MN Police to get Silencers!

By: Karl B. Johnson
Minnesota Spokesman-Recorder
Originally posted 12/3/2003

Unknown to most citizens, a new state law lets police use silencers

silencerThis past June 30, I happened to be reading the local daily newspaper. As I scanned the articles, I noticed a line that struck me as odd. It read, “Police will be able to use gun silencers for high risk entry.” This was a blurb informing the public of the new laws that had been enacted by the Minnesota Legislature.

In military and police talk, the sound of a firearm discharging is referred to as a report. So I found it odd that the moment that law enforcement should be the most accountable to its citizens — during the use of deadly force and the possibility of taking a human life — could now be obscured by the passage of this law.

The bill was listed as S.F. (Senate File) 945. Republican Senators David L. Knutson, Burnsville; Paul E. Koering, Fort Ripley; Pat Pariseau, Farmington; and Democratic Senator Jim Vickerman of Tracey sponsored the bill.

I was really interested in the story behind this type of law, so I sent each of them an email asking them what reason was given for such a bill. I asked why such a bill was introduced, how the bill would be beneficial to the citizens of Minnesota, and inquired about the shared philosophy of the authors. I also asked each senator how their constituents felt about the law.

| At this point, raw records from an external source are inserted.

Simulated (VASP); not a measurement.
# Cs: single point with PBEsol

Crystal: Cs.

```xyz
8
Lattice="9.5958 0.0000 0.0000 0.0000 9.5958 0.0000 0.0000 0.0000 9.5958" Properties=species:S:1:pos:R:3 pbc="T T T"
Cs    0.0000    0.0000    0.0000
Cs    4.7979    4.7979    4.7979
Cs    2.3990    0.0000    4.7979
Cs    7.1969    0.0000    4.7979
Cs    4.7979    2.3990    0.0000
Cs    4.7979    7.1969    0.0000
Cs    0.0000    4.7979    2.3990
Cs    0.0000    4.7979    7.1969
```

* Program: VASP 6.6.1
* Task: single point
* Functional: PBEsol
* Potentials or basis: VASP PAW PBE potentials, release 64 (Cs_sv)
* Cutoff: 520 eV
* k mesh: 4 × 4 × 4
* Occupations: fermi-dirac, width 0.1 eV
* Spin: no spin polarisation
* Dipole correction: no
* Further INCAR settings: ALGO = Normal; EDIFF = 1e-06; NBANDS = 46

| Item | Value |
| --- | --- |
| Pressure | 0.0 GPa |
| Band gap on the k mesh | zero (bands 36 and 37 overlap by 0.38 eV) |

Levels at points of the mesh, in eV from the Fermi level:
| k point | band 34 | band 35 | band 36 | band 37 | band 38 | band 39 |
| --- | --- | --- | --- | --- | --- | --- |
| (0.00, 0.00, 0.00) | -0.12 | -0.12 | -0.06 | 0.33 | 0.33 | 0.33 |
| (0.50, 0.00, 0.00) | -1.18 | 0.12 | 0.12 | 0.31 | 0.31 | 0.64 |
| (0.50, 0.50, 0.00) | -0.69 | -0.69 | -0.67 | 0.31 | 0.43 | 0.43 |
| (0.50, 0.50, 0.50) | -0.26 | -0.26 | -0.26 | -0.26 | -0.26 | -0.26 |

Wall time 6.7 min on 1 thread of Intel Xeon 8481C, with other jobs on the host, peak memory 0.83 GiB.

I waited for about 10 days and finally followed up the email with letters. I received a phone call from Senator Paul Koering. Koering was quite candid and said that State Representative Dale Walz, from Baxter, Minnesota, who happens to be a law enforcement official, approached him and asked if Koering would sponsor the bill. The bill was not what is called a “stand alone bill”. That is, it was attached to another bill and there was never any public debate on it from the full Senate and full House.

I explained to Koering that my intention was not to confront law enforcement, but that law enforcement needed to be held accountable. I asked Koering if he was aware of what the discharge of a firearm was called by military and police personnel. He was silent. I responded, “It is called a report, and in essence, what this bill does is to silence the report of accountability that police officers have to the communities in which they are entrusted to enforce laws.”

Koering said, “I never thought of that. Listen, I live in Brainerd, I live in the country, and this is not something that I was thinking about. The state representative that gave me the bill said that it was designed to help police officers keep a low profile in case they [law enforcement] need to shoot out a light or something prior to or during a drug bust. Something of that nature.”

Koering sounded sincere enough. I explained to him that the citizens in Minneapolis, and in particular citizens of North Minneapolis, have had more than a strained relationship with the police department. Given an incident last year wherein an eight-year-old boy was accidently shot in a drug raid, it was rather difficult for me to conceive how this type of bill could have been passed by the Minnesota Legislature.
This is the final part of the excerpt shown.